Gracie Barra Bristol, (BJJ), Can Sönmez, Bristol, UK - 27/10/2011
Last time, I talked about the two main ways of maintaining the mount, which are low mount with grapevines, along with high mount, walking your knees up into their armpits, squeezing your legs into their sides. However, as with all the other dominant positions in BJJ, sometimes you'll find your opponent is about to escape. Rather than lose the position, there are several transitions in mount that mean you can retain control.
The most common is probably technical mount, sometimes referred to as seated mount. I mentioned this briefly in my previous lesson, but I wanted to spend more time on it tonight. If they turn under your mount, turn with them, so that you're facing in the same direction as their head. They will end up facing away from you, balanced on their side. As you turn to follow them, lead that turning motion with your knee, sliding it along their back. The other knee comes off the floor, meaning that you can now jam the heel of that raised leg into their hip. This is key: if you leave any space, you're vulnerable to their escape.
I tend to have the foot of the leg by their back tucked close to them, to cut off space. However, that may not provide as good a base compared to angling the foot away slightly, should they try to shove you in that direction. Lean into their shoulder with your upper body, to further help stabilise the position and remove any gaps. From there, I like to reach through with my lower hand and grab their collar, ready to initiate some choke attempts.
If you can get a decent grip on their upper body, then you can also apply some lessons we learned about other positions. For example, a while ago I showed one of Andre Galvao's methods for keeping the back. If you look at that technique, you'll see that certain stages are quite similar to the technical mount. So, if from reason the foot you have by their hip is slipping and they try to catch it in half guard, try sliding your other knee right to their head and rolling them to the other side. Due to their half guard attempt, they've already given you one hook, so you just need to insert the other.
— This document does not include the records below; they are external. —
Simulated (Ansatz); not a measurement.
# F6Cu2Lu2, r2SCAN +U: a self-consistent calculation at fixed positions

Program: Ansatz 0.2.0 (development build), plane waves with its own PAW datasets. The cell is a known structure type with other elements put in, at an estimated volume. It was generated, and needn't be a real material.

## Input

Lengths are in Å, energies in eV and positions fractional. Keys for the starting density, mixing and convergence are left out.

It is also worth keeping in mind that you can of course switch back to full mount. That may present itself if they turn towards you from technical mount. By doing that, they're basically putting themselves back underneath full mount: you just have to adjust your leg positioning slightly. Always try to stay fluid, rather than locking yourself stiffly into one position.
A more secure way to go to the back from mount is to use a gift wrap, which you'll also see called twisting arm control. If they have an elbow exposed (e.g., they might be reaching over to grab their own collar, in an attempt to protect their neck), you can push into that with your chest, to shove their hand down next to the side of their neck. If you then reach under their head with your arm and grasp their wrist, you can pull it tight.
Use that grip on their wrist to turn them on their side, switching your legs to the technical mount position. Drop backwards, pulling them along with you using that gift wrap grip. The first hook is simple, as you already had that foot by their hip, so it is in position. For the second hook, your knee that was by their back slides into position, as you are pulling them past it.
Another option is to switch into s-mount, which is often the precursor to an armbar (which I'll cover next week). From full mount, slide one knee up towards their head. Your other knee is going to drive into their far arm. Once you have their arm roughly at the level of their chest, swing the lower part of your far leg: your foot should point towards their head, with the rest of the leg curled around their armpit. It is important you keep this tight.
You should now be turned towards their far side, sitting back on your near side heel. To further tighten up the position, you can reaching under their head and grabbing your far ankle, pulling it towards their near side. Stephan Kesting recommends you slightly raise the knee that is by their head off the floor, to put additional pressure into their diaphragm. A final tip on s-mount, this time from Aesopian (fill out his gi survey if you haven't already), is to hook their far leg with your free arm, to diminish the power of their bridge. He also tends to drive his near side knee a bit further, so that it slides under their head.